Here's one:
bnf = rules ;
rules = rule ;
rules = rules rule ;
rule = lefthandside EQUAL righthandside SEMICOLON ;
lefthandside = IDENTIFIER ;
righthandside = ;
righthandside = righthandside token ;
token = IDENTIFIER ;
token = QUOTEDLITERAL ;
This leaves IDENTIFIER, QUOTEDLITERAL, EQUAL and SEMICOLON undefined, under
the assumption that the BNF is defined over langauge tokens.
You can define BNF over characters. Just add:
EQUAL = '=' ;
SEMICOLON = ';' ;
IDENTIFIER = letter ;
IDENTIFIER = IDENTIFIER letterordigit ;
letterordigit = letter ;
letterordigit = digit ;
letter = 'A' ;
...
letter = 'Z' ;
digit = '0' ;
...
digit = '9' ;
Left as an exercise for the reader: add choice (|), multiple rules, and kleene star to make this a BNF for EBNF; this answer obviously weasels on handling of blanks, but you can handle that by inserting a "blanks" nonterminal wherever blanks are allowed (icky but works). There are BNF specification systems in which you actually do write the grammar essentially over characters, and that kind of implicit blank nonterminal insertion is done for you (e.g., Stratego's "Syntax Definition Formalism" ).

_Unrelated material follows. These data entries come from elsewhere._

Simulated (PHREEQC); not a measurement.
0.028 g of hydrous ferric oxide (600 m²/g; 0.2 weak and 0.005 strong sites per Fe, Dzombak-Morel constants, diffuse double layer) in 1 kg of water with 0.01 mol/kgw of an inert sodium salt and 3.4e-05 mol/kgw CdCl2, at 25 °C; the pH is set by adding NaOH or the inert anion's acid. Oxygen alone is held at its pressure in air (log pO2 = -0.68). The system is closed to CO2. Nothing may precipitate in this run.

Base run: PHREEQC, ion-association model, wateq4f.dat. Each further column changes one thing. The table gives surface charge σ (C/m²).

If you want an mind-blowing lesson in BNF-about-BNF, you should read the paper/do the tutorial for a BNF-processing system from honest-to-gosh 1965 called "MetaII". This paper describes how to do BNF in BNF, and how to build two compilers, in all of 10 pages.
(One big lesson here: read all the computer science stuff from the 60s and 70s. There isn't that much of it, and you'll be astonished by how much good material there is).